Pam Longobardi’s Drifters Project, an exhibition of photography and installations made from ocean plastic, draws to a close at 24 N Lexington Avenue at the end of this month. It has been a real privilege to share her work with you, and we’re excited to welcome Longobardi for a closing reception/gallery talk/book signing on Friday, February 1st, at 5PM. This event is free and open to the public. The artist will talk about her experiences with refugees in the Mediterranean and her work that addresses the environment, climate change, and humanitarian issues. Light refreshments will be served during this Artist Reception and Book Signing. We hope to see you there.
Longobardi’s artwork involves painting, photography, and installation to address the psychological relationship of humans to the natural world. She has exhibited her artwork across the US and in Greece, Monaco, Germany, Finland, Slovakia, China, Japan, Italy, Spain, Belgium, Costa Rica and Poland. She currently lives and works in Atlanta and is Professor of Art at Georgia State University. Presently she drifts with the ongoing Drifters Project, following the world ocean currents. With the Drifters Project, she collects, documents and transforms oceanic plastic into installations and photography. The work provides a visual statement about the engine of global consumption and the vast amounts of plastic objects and their impact on the world’s most remote places and its creatures. Longobardi’s work is framed within a conversation about globalism and conservation. Longobardi participated in the 2013 GYRE expedition to remote coastal areas of Alaska and created project-specific works for the exhibition at the Anchorage Museum February 2014. Longobardi was featured in a National Geographic film on the GYRE expedition and her Drifters Project was featured in National Geographic magazine. Also in 2013, Longobardi created a site-specific installation for a special project of the Venice cultural association Ministero di Beni Culturali (MiBAC) and the Ministry of Culture of Rome for the 55th Venice Biennale, on the Island of San Francesco del Deserto in the Venetian Lagoon, a work made from plastic water bottles, mirrors and a satellite dish that signaled an apology to St. Francis across the lagoon to the island of Burano. She exhibited photography in Seescape at George Adams Gallery in New York, and won the prestigious Hudgens Prize (2013), one of the largest single prizes given to an artist in North America. She has an ongoing collaboration supported by the Ionion Center for Art and Culture in Metaxata, Kefalonia, Greece. In 2014, Longobardi was awarded the title of Distinguished University Professor, and has been named Oceanic Society’s Artist-In-Nature.
About Drifters Project, Longobardi comments:
“In 2006, after discovering the mountainous piles of plastic debris the ocean was depositing on the remote shores of Hawaii, I began collecting and utilizing this plastic as my primary material in my project called Drifters. Since then, I have made scores of interventions, cleaning beaches and making collections from all over the world, removing thousands of pounds of material from the natural environment and re-situating it within the cultural context for examination. These collection missions were originally done solo, as part of my process, but soon grew to encompass thousands of people in hundreds of global sites. I approach the sites as a forensic scientist, examining and documenting the deposition as it lay, collecting and identifying the evidence of the crime.
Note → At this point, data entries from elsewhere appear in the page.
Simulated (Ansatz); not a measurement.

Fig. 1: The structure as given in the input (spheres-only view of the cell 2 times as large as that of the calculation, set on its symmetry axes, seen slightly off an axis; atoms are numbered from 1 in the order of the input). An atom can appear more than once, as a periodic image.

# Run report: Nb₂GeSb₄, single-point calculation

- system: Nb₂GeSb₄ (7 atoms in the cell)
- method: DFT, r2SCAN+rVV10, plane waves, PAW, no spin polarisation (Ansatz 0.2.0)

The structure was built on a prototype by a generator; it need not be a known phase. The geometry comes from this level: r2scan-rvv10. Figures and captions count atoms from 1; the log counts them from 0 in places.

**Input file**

Plastic objects are the cultural archeology of our time. These objects I see as a portrait of global late-capitalist consumer society, mirroring our desires, wishes, hubris and ingenuity. These are objects with unintended consequences that become transformed as they leave the quotidian world and collide with nature to be transformed, transported and regurgitated out of the shifting oceans. The ocean is communicating with us through the materials of our own making. The plastic elements initially seem attractive and innocuous, like toys, some with an eerie familiarity and some totally alien. At first, the plastic seems innocent and fun, but it is not. It is dangerous. We are remaking the world in plastic.
In keeping with the movement of drift of these material artifacts, I prefer using them in a transitive form as installation. All of the work can be dismantled, reconfigured but nearly impossibly recycled. The objects are presented as specimens on steel pins or wired together to form larger structures. I am a conceptual artist with a strong affinity to materials and process. I was trained as a painter and printmaker, and continue this in my studio practice, but have always worked in varying mediums from photography to painting and collage to installation, allowing the ideas to dictate the materials I work with. I am interested in the collision between nature and global consumer culture. Ocean plastic is a material that can unleash unpredictable dynamics. I am interested in it in particular, as opposed to all garbage in general, because of what it reveals about us as a global culture and what it reveals about the ocean as a type of cultural space, as well as a giant dynamic engine of life and change. As a product of culture that exhibits visibly the attempts of nature to reabsorb and regurgitate this invader, ocean plastic has profound stories to tell.”